It’s easy to get into a writing rut when you’re spending so much time writing about or for one thing. I’ve been busy writing for my book but in an effort to keep my brain nimble I’m also peppering in work based on writing prompts from the groups or pages I’m a member of.
Today, I saw one from Writer’s Digest that piqued my interest as a former photography and darkroom instructor. The prompt is this:
Your character is a photography student using a darkroom. While their film processes, they realize that they’ve captured something that they hadn’t intended on… what is it? Word count of 500 max.

Sounds good to me; here we go!
Found in the Darkroom
Beth was excited to process the film she had shot on the class trip downtown. The assignment was to ‘capture pattern and texture that we see but don’t notice’ and she felt she had nailed it. She concentrated on details in the buildings and sidewalks, filling her frames with repetitive stonework, bricks, and gravel.
Shooting was great but she loved processing film; she felt she was opening a Christmas present every time because although she knew what she thought her images would look like, there was always a surprise. Sometimes good, sometimes not so much. Either way, the anticipation was addictive.
Working quietly, she finished processing the film, dried the negatives and prepared to make a contact sheet. Cutting the film into the neat, five-frame strips she was pleased with what she saw. Not bad, she thought to herself, becoming even more eager to print off the sheet.
She moved her work to one of the available enlargers and made her contact sheet. Taking the still-white paper to the chemical baths she thought, here comes the best part. And as always, as she gently moved the paper around in the developer with her tongs, the images started to appear. The contrast was great, the exposure too. She was pleased! She moved the paper through the stop and rinse and found a spot on the strings to dry. Standing back and looking at her work, she was proud of how much she had improved since the beginning of the year when her images were just muddy shades of grey rather than the sharp images she saw before her now. Then she noticed it. She tilted her head to line up with the diagonally hanging sheet and looked closer.

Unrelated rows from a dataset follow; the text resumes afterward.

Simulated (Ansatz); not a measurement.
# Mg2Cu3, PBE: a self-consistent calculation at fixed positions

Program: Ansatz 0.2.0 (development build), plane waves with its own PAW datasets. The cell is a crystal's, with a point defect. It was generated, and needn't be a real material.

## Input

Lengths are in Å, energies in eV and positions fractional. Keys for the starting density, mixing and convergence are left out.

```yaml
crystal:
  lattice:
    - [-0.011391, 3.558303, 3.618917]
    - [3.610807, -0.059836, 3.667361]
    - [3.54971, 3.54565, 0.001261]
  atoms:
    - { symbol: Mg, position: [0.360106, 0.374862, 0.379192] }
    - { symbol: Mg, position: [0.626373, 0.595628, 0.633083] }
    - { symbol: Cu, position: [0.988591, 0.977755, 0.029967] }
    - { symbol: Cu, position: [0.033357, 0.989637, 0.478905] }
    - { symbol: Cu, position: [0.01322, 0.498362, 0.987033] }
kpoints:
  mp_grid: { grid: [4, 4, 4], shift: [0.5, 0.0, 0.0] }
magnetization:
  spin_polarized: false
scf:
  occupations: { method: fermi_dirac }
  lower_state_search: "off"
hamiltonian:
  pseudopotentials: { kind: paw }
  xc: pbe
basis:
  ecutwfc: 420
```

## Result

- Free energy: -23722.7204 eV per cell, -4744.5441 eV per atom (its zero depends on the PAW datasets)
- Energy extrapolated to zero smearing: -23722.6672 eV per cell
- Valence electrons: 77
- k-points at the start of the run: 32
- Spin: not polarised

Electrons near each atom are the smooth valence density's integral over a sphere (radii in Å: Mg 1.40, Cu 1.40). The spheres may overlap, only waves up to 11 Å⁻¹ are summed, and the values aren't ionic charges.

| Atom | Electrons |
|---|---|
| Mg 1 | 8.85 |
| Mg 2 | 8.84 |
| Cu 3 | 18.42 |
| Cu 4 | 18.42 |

“What the…?” I have to look at this in the light. Beth grabbed the still dripping sheet and went out of the darkroom into the class. After a moment of her eyes adjusting from the deep red light of the darkroom, she saw it even more clearly. There, in her close-up image of the gravel path leading to the park, the word PEACE spelled out with larger stones surrounded by the small pea gravel around them. The word jumped off the page despite being a small, negative-sized image. She hadn’t even noticed it when she took the picture, she was concentrating on focus and exposure so much she didn’t even see the message she was capturing.
Beth hurried back through the door to the darkroom, grabbed the negative, and made two enlargements. She posted one on the board by the Student Union and took the other to her grandmother. Beth’s mind was filled with the stories her Bubbe had shared of her childhood in occupied Paris and her eventual escape to Switzerland. Beth wanted to give her a small token of how much she appreciated what her Bubbe had been through and that still, peace finds a way.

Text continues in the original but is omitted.